One of the benchmark releases of late '60s New Hollywood, Rosemary's Baby has acquired iconic status probably more through its pop cultural notoriety than its inherent merits. Made at the height of the counter-cultural upheaval of the time the film gained an even greater reputation by the brutal murder of Polanski's pregnant wife, Sharon Tate, the following year by the Manson family.

Adapted from Ira Levin's novel of the same name, the subject of modern-day devil worship was in itself a contentious subject, whilst Mia Farrow, the daughter of Maureen O'Sullivan and Hollywood producer, director and screenwriter, John Villiers Farrow, who was a television star of the day thanks to Peyton Place and making her first major film appearance was at the time married to Frank Sinatra who served her divorce papers on the set when she refused to quit the film.
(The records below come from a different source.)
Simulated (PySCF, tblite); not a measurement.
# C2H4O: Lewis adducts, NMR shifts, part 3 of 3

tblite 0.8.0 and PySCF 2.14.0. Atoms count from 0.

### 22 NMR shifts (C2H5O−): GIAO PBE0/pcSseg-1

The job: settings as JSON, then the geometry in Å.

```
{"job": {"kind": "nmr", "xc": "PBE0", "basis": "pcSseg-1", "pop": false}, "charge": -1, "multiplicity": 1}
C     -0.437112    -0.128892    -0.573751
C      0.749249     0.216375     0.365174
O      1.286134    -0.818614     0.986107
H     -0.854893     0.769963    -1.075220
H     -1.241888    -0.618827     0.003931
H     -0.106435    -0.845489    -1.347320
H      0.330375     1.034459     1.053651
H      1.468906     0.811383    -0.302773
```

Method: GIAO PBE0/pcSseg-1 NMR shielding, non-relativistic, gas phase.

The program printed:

Such considerations aside, Polanksi's direction endows what might have been a risible fright-fest into a credible psychological thriller/horror story although the film is overlong in setting up the happy young couple, (surprisingly well-off on an itinerant actor's income) and indulges in some rather cheaply-done dream sequences. Polanski is aided by a solid cast of veterans, including Ruth Gordon who won a Best Supporting Actress Oscar for her role as Rosemary's nosy neighbour.

Farrow made her most famous-ever screen appearance and except for some rather dodgy make-up moments epitomized the waif-like beauty that was the hallmark of the day whilst famous independent director, John Cassavetes, plays her spineless husband and the voice of Donald Baumgart, the blind actor only heard on the telephone, is that of an uncredited Tony Curtis.

Polanski takes the psychological approach to the subject-matter much as he did with Repulsion although not as effectively as that film which was far more rigorous in bringing home the inexorable descent of its lead character into madness. Here there is too much play with the notion of whether Rosemary is imagining things or not, summed up with the too clever ambiguous ending.

FYI: The film uses as its New York location, the Dakota Building outside which John Lennon was shot dead in 1980.